After over a month of searching for her, the break in the case came when home surveillance video from the night of July 18, 2018, spotted the silhouette of a woman running -- as well as repeated sightings of a black Chevy Malibu, prosecutors said. An investigator later spotted the vehicle and identified the driver as Bahena Rivera, Klaver said.
After initially denying knowing about Tibbetts, he then admitted he had seen her the night she disappeared, said he found her attractive and said he circled back for a second look, Klaver told the jury. He allegedly admitted he had followed Tibbetts and jogged next to her. She had threatened to call the police, and Rivera admitted he got angry and fought with her, Klaver told the court.
"The next thing he remembers" was that he was driving and realized Tibbetts was in his trunk, Klaver said. Rivera allegedly admitted he took her bloody body out of the trunk, carried her into a field and placed corn stalks over her body, according to Klaver.
He then led investigators to the scene, where her body was found hidden under corn stalks, prosecutors said.
Although Bahena Rivera did not explicitly tell investigators he stabbed Tibbetts, prosecutors said that was the only conclusion.
"He says that he blacked out. He didn't black out. He just didn't tell (an investigator)," Brown said Thursday.
"He's telling the officers, in telling those statements, 'I killed Mollie Tibbetts.' That's what he's saying. That's what the statements all point to," he added.
Bahena Rivera's testimony in his own defense Wednesday sharply contradicted his earlier admissions, though.
He testified he was taking a shower when two unknown, masked men broke into his trailer and demanded his help. One had a knife and the other had a gun, he said.
He testified that they forced themselves into his black Chevy Malibu and told him to drive toward town. That was when he said they came across a young woman he now knows to be Tibbetts.
Bahena Rivera testified that he was told to stop, while the man with the knife exited the car. He said both men then got out of the vehicle and he heard them opening and closing the trunk. When the men left, he said he found Tibbetts' body in the trunk of the car. He said he took her body out of the trunk, placed her in a corn field and covered her body with corn stalks.

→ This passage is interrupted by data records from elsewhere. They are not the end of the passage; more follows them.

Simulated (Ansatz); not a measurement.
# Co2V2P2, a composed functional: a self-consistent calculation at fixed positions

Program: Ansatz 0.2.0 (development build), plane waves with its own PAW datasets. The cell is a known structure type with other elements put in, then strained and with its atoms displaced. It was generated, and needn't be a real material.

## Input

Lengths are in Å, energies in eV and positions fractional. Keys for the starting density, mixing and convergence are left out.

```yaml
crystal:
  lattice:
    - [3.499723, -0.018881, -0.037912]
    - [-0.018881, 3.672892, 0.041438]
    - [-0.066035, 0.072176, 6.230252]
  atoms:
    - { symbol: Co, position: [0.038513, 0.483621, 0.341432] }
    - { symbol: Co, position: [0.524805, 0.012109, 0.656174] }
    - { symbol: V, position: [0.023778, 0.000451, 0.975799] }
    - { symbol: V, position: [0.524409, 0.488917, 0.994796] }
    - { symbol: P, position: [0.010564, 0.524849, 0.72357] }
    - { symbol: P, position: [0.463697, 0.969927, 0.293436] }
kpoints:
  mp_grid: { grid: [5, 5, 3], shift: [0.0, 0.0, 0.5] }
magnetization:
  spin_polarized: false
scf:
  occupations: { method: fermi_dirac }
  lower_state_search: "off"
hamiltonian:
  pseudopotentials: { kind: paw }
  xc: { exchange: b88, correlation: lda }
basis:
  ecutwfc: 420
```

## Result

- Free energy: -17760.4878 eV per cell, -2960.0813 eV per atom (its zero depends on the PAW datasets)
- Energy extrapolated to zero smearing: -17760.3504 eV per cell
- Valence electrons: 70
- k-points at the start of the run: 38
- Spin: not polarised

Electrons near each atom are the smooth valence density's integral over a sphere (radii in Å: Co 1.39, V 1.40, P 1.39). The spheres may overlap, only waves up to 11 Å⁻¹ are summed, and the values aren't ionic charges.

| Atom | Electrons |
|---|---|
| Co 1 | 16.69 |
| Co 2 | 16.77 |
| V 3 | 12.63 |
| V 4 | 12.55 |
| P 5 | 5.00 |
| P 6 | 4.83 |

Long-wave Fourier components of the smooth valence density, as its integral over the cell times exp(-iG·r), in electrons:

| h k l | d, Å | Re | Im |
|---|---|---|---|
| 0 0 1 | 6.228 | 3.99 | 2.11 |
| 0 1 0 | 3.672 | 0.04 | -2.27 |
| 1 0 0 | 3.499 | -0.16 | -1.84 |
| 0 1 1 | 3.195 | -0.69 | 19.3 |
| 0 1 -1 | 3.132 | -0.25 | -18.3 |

Bahena Rivera said he didn't know why the men sought his help. He testified that he falsely confessed to police because he feared the men would harm his daughter and ex-girlfriend and because he thought telling investigators what they wanted to hear would help him.
Correction: An earlier version of this story misstated the details of Bahena Rivera's alleged confession. He did not confess that he killed Tibbetts, but said he had followed Tibbetts on a run, got angry at her and "blacked out" before finding her bleeding in his trunk and then buried her in a remote cornfield, according to an arrest affidavit and testimony at trial.